Science!

[dvandom]

Well, more like science, not SCIENCE!. But still. Back in grad school I worked out an explanation of the Coriolis force that didn't require using all sorts of complicated principles. It had holes, and I found a better explanation. That has stood until recently, when a guy in Germany started emailing me about a problem with it. I'm still not totally sure what he's getting at, but clearly it's time for another revision. And here it is! The part I need to re-explain in the most depth isn't done yet, I'm still building the props.

Edit: I borrowed a basketball from the lab equipment room and used it and some micro-Gundam figures to finish up my explanation.

Comments

[foomf.livejournal.com]

But there's no preferred north in this case - with a two-point problem, you never have to move off the equator no matter where it is.

And with regards to coriolis force, all this geometry serves only to identify the vectors involved. And the amusing thing about that: there's a right-hand-rule governing the expansion of a triangle to a sphere. The bulge will always be to the outside, which (standing at any vertex and facing out) will map the points to the right of where they would be on the planar view.

[dvandom.livejournal.com]

Part of defining an arbitrary north is that you're establishing a great circle upon which you're standing. If you say you're shooting something north on a non-spinning sphere, it will keep going north. If you say, "That's north, now I will shoot this east" and turn 90 degrees before firing, your shot will start to curve to the right as it follows a great circle rather than following the arbitrary line you draw on the ground.

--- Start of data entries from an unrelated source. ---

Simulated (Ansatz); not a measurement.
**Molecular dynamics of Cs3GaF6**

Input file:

I doubt this issue will bother the target audience, but I'll put in an aside anyway. :)

[foomf.livejournal.com]

The arbitrary line you draw on the ground is also a great circle segment. It's illusionary to think it's flat; on a sphere, there is no flat. You can demonstrate it by drawing all this on a balloon, then inflating it.

If you have a transparent bowl and the balloon is too opaque to see through, you can demonstrate the 'flat' part by showing the flat balloon under the bowl, then inflate the balloon and draw the line on the outside. The curve becomes immediately obvious when you look from the 'start.


Yeah, I figured all this out in third grade when the teacher was trying to explain parallel lines and that they don't ever meet, except of course in a curved space-time, and she didn't understand that. This is what happens when you teach new math before you teach arithmetic - the kids can grasp really interesting concepts but cannot perform simple calculations in reasonable time.

[foomf.livejournal.com]

AHA! I just spotted the problem.

No, if you shoot east and are facing east, the shot will not curve. The curve, as mapped to your planar view, is still entirely vertical and thus appears to be a line.

Now if you are facing North and shoot something to the northeast, and manage to keep the trajectory visible, you will see the rightwards bulge, of course, since the center of the translation is north. And it will arc back in again.

[foomf.livejournal.com]

And incidentally, you can see this effect in jet contrails.